Kenneth Mills, William B. Taylor, eds. Colonial Spanish America: A Documentary History. Wilmington: Scholarly Resources, 1998. xxiv + 372 pp. $30.95 (paper), ISBN 978-0-8420-2573-7; $60.00 (cloth), ISBN 978-0-8420-2572-0.
Reviewed by Robert Jackson (SUNY College at Oneonta)
Published on H-LatAm (September, 1999)
One of the most difficult tasks that a teacher faces is selecting texts that will help students understand the complexities of Latin American history. Choices include conventional texts, articles and/or monographs written by historians of Latin America and other scholars, and documents. The current volume reviewed here combines three types of sources for classes in the colonial period of Latin America: translated documents; visual documents, including paintings, maps and diagrams, and architecture; and a handful of article length studies by professional scholars. The editors provide a useful introduction to the volume, as well as introductions to each document/article. Mills and Taylor have done a good job presenting a user-friendly volume.
For teaching purposes I find this volume to be too idiosyncratic and narrowly focused on the particular interests and orientation of the two editors. The emphasis is on social history and the church as a metaphor for Spanish American society, politics, and economic patterns. For example, William Taylor contributes a short article entitled "Parish Priests and Indian Resistance in Late Colonial Mexico," which is taken from his most recent book on the clergy in colonial Mexico.
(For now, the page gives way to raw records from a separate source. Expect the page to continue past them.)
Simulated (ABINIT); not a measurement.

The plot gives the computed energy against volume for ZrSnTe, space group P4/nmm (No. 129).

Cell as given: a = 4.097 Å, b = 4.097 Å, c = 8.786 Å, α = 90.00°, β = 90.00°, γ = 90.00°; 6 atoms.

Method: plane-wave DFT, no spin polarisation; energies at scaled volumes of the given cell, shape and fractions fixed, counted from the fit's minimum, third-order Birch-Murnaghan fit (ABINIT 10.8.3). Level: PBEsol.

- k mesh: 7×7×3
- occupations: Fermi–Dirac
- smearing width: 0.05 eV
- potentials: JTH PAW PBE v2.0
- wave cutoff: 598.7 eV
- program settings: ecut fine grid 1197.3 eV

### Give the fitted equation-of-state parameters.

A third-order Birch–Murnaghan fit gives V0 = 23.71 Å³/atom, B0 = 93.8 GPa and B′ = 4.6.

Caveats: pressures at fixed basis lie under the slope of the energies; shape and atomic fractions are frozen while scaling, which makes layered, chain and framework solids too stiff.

One of the visual documents is two casta paintings that date to eighteenth century Mexico. The Spanish American caste system and the organization basis of late colonial Spanish America was a topic that Taylor wrote on some two decades ago. This is not to say that these are not important topics and the documents selected are not interesting, but rather other equally important topics receive little or no attention.
Quantitative topics such as economic and demographic history receive little attention, as does the development of the frontiers of Spanish America. Moreover, despite the inclusion of several documents, the Bourbon reforms also receive inadequate attention. Readers of this volume learn little or nothing about mining, which was a very important economic activity during the colonial period in Mexico and the Andean region. Although the authors include documents regarding the indigenous populations, there are many aspects of the historical experience of indigenous peoples under Spanish rule that does not receive attention. Too many important topics receive little or no attention.
The other problem that I have with this volume is the format. I personally do not present many primary sources to lower division undergraduate students, and prefer to assign articles/monographs that have already digested and analyzed raw data. Latin American history survey classes are lower division classes at many institutions. I could assign some primary documents to advanced undergraduates, and certainly to graduate students. Therefore, I would have little use for this volume in my survey classes. I also do not like the format of mixing monographic articles with documents. I prefer a book that does either one or the other, and actually prefer the greater flexibility of being able to assign individual sources rather than having to rely on a book such as the Mills and Taylor text that has chosen the topics. Other instructors may appreciate the emphasis presented in this volume, but I find it too narrowly focused to be of much use.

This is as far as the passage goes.